Handwritten digit recognizer built using Keras and Tensorflow, and trained with 60,000 images from the MNIST dataset. Here, without getting too technical, I'll briefly explain my model and some of the techniques used to improve its accuracy.
A convolutional neural network (CNN) is a class of neural network most often used in computer vision (i.e. interpreting & understanding the visual world, such as an image). An image can be broken down into a series of pixel values that indicates its colors and brightness, and we can use this to identify objects, and in our case, handwritten digits.
Below is an examplar of the architecture of a CNN:
Convolutional Layer:
This layer condenses the input image using a kernel/filter, which takes in a section of an image and moves through the input image until every part of the image has been traversed. The point is to extract the features of the input image.
Pooling Layer:
This layer reduces the spatial size of the input image once again, and the purpose is to decrease the computional complexity. In my model and in most models used for digit recognition, max pooling is the preferred pooling method. Max pooling returns the maximum pixel value in the kernel as supposed to average pooling which takes the average of all pixel values inside the kernel. This is extremely useful in extracting dominant features and handling features that are rotated or in an unconventional position.
Flattening Layer:
The input data needs to be 1-dimensional linear vector in order to be classified. The flattening layer converts the data into 1D arrays to be processed by the model.
Building a CNN from scratch takes an insane amount of work. Thankfully, the existence of frameworks like Tensorflow and PyTorch makes that process a lot easier, and in the case of digit recognition, the programmer's main objective is to fine-tune the model to achieve the highest accuracy possible.
Below is the architecture of my CNN used for digit recognition:
On top of the ideas introduced above, here are some other techniques used in my model:
Batch Normalization:
When training a ML model, data is often grouped into batches. Batch normalization standardizes the inputs to a layer for each patch, and this stabilizes the training process, reducing the number of training epochs required.
Dropout:
The Dropout layer nullifies the contribution of some datapoints toward the next layer. This is crucial in preventing overfitting - the model fits the training data "too well" and becomes inaccurate when it encounters unseen data.
In the Kaggle Competition in Digit Recognition, my model is able to achieve a score of 0.99907, which ranks top 100 out of all the competing teams.

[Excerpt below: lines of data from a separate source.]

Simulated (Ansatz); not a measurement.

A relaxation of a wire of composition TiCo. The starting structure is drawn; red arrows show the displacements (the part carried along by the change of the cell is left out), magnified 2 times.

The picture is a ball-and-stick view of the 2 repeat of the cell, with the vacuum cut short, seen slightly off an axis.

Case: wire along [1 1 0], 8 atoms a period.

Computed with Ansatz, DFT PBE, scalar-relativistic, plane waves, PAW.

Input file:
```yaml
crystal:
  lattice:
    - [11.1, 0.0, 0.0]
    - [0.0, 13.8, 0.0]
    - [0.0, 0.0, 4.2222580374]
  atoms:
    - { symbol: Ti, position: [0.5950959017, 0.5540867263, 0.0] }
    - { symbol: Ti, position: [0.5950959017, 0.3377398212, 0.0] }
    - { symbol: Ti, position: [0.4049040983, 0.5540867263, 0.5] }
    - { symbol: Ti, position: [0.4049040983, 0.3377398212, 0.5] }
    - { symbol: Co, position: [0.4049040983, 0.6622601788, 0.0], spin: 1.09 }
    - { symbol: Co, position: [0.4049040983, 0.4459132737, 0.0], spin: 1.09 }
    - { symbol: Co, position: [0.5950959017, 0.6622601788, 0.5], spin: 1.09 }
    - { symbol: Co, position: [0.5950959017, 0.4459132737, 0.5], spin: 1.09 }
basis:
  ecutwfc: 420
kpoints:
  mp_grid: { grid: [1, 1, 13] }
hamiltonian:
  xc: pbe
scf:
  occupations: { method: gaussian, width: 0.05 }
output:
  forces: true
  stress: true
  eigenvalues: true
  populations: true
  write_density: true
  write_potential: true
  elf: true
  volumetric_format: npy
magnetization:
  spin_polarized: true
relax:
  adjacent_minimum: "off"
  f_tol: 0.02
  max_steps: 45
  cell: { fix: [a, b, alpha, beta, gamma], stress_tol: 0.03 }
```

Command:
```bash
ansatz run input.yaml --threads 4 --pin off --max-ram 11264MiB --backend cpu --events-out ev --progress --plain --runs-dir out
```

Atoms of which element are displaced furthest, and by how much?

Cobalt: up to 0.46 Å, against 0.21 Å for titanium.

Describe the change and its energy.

I decided to deploy my model using a web app. The frontend is handled using BootStrap and the backend is handled with Flask. Here's what it looks like in action:
One thing that I noticed while testing the product is that the model accuracy seems a bit lower compared to the score achieved in the Kaggle Competition. This is likely due to the fact that the Kaggle tests rarely contain rotated or weirdly-position images. An update/improvement on the rotational and positional invariance of the model may come in the future.